| HN Mirror

>I can easily imagine it having no understanding of "what humans want/need".

There are many examples of human needs in the current dataset; and we usually state our wants rather explicitly. It would be some AGI that starts from this training data and knows our languages but knows nothing about us. Using your phrasing, we can say that the current training method guarantees some alignment (the AI would understand us at least in part, but won't necessarily do what we want).

To have AGI without such understanding, someone would have to explicitly design a new method that ignored human data, and then find some way to evaluate it without referring to humanity, yet maintain generality without any tests, all this for no good economic reason when the current methods work and allow us to use huge free datasets.

It's something to keep in mind for evaluating some future non-currently-existing training method (maybe some way for AI to train AI using artificial datasets?), but not a current concern.

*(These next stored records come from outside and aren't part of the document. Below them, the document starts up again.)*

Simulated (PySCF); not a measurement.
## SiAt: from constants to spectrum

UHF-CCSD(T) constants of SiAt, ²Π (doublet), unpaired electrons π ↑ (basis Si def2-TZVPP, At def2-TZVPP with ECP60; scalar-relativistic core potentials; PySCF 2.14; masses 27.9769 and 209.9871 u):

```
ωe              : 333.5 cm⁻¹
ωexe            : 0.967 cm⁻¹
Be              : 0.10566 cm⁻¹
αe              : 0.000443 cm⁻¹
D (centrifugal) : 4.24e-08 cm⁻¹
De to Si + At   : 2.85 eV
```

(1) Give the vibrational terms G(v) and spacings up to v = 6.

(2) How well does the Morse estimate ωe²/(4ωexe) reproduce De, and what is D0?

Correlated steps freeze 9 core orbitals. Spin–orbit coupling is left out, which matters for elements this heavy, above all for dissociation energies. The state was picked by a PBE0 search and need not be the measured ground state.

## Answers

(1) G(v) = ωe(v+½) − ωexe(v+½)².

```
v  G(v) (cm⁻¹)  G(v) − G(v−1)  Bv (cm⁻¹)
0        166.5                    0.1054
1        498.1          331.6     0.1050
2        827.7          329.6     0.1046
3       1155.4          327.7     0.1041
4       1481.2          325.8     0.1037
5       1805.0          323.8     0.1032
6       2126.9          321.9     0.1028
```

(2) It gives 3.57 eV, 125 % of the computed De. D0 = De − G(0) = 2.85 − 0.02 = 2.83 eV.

>the near-certain destruction of unaligned AGI

It's not near-certain. We have no idea how a true AGI would act. One might assume the worst - and that's arguably fine out of a safety perspective - but an engineer also learns that concentrating on one worst-risk outcome can lead to much worse outcomes on other risks.

Take the famous paperclip maximizer. True intelligence is rarely monomaniacal. The maximizer is very likely an example of aligned AGI, where the humans in charge did too good a job of attuning it to create paperclips. Another example: a true AGI is unlikely to believe in some cult's apocalypse - but if the cult has access to alignment, then they could get an AGI to do their irrational bidding. We know these groups will try to use AGI, because some cult already tried to use science for extreme measures[0].

Basically, every scenario of "unaligned AGI does something bad" is equivalent to a scenario of "aligned AGI does something bad because human made sure with alignment that AGI would do it", and there's no scientific reason to assume the former is more likely than the latter*. If the AI-safety camp keeps ignoring obvious issues, people aren't going to take alignment seriously beyond lip-service or using the phrase as a cover for monopolization. Frankly, the way the AI safety camp talks about all this makes all the risks much more likely.

[0] https://en.wikipedia.org/wiki/Tokyo_subway_sarin_attack

* This suggests a lot of the work should go to reactive solutions where even if an AI goes bad, it won't have the ability to do harm.

** There's another scenario, where human competition leads us to basically make humans redundant, but again it doesn't matter here whether AI is aligned or not. Yet another issue that we'll not talk about, because both AI camps feel it critical to put their heads in the sand.